1 Thessalonians 5:16-24 (Third Sunday in Advent—Series B)

Lutheran Church of Our Redeemer, Enfield, CT

December 11, 2011

In the name of the Father and of the Son and of the Holy Spirit.  Amen.

 

Our text is the Epistle Reading for the day, 1 Thessalonians 5:16-24:

Rejoice always, pray without ceasing, give thanks in all circumstances; for this is the will of God in Christ Jesus for you. Do not quench the Spirit. Do not despise prophecies, but test everything; hold fast what is good. Abstain from every form of evil. Now may the God of peace himself sanctify you completely, and may your whole spirit and soul and body be kept blameless at the coming of our Lord Jesus Christ. He who calls you is faithful; he will surely do it.

What parts of a person’s life need to be Christian and what parts of life is it okay if it’s worldly?  How much Christianity is enough?  Are you and I satisfied with a partial Christianity?  Maybe we’ve never examined our lives from this angle before.  Do we live our lives as partial Christians?

A partial Christian has parts of his or her life that are Christian and parts of her or his life that are not.  Partial Christians have parts of their life where they will hold to Biblical principles and parts of life where they will do as they see fit.  There’s a lot of jockeying for position, if you will.  Which aspect of life will I connect to my Christian faith and which areas of life will remain outside of my Christian faith?

I guess it sounds a little crazy that Christians should do such a thing.  Doesn’t every believer want all of his or her life to be filled with the things of God and the Word of God and the love of God?  Yes, but stop for a moment and take a look at your life.  Are there parts of your life that are still worldly?  If so, then you may be satisfied with a partial Christianity.  “Oh, Pastor,” you say, “I would never be satisfied with that.  I’m not like that.”  Ah, but you are.  I know you are, because I am like that.
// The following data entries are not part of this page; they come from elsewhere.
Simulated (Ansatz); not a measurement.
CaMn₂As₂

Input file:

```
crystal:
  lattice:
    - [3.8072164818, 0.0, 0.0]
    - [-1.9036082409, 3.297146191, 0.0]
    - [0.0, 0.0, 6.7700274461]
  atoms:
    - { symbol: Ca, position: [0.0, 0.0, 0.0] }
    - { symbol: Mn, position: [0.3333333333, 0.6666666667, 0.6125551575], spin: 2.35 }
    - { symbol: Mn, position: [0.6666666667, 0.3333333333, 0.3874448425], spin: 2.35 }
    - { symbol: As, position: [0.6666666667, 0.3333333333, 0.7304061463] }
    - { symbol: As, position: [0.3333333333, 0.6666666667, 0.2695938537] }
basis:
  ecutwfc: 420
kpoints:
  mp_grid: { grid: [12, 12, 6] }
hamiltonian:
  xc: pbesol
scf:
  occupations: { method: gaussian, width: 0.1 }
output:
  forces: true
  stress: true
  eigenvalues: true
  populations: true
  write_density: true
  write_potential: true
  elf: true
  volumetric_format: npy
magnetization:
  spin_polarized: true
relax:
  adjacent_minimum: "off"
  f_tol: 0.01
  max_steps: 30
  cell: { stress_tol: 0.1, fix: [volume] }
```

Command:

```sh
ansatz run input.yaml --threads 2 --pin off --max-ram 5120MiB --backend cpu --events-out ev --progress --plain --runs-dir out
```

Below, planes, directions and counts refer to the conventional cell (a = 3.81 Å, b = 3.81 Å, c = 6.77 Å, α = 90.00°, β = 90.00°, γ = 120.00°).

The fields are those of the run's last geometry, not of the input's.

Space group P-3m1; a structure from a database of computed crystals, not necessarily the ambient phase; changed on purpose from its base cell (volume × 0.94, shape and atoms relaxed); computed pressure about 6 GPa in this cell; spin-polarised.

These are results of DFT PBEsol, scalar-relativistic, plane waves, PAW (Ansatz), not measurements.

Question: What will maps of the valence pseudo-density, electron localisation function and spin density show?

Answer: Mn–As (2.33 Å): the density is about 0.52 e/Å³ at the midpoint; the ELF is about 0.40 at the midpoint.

Every one of us has worldly things that we hold onto, things we are not willing to give up, areas of life that we are reluctant to yield to the Lord.  For some of us it is language, bad language.  We feel we have to say things around our friends and coworkers that we would never say to our mothers nor to the person sitting next to us in the pew.  If we don’t use those words, we’re not cool, not part of the group.  All we want to do is fit in, so we don’t allow our Christian faith to affect that part of our life.

When we make the choice to have a partial Christianity we are found to be quenching the work of the Holy Spirit.  We end up despising the Word of God saying that it doesn’t pertain to a particular part of our life.  We fail to hold fast what is good because our desire is to keep the form of evil which we are too selfish to give up.  This partial Christianity which results from the extinguishing of the Spirit in our lives can lead us deeper into sinful, addicting behaviors like the world of Internet pornography, biting sarcasm, unpredictable anger, or grudges that won’t leave until there is revenge.  We are left with skeletons in our closets that end up rattling louder and louder.  We end up in despair and guilt, knowing there are parts of our life that we hide from others, yet we continue to live out in other circumstances.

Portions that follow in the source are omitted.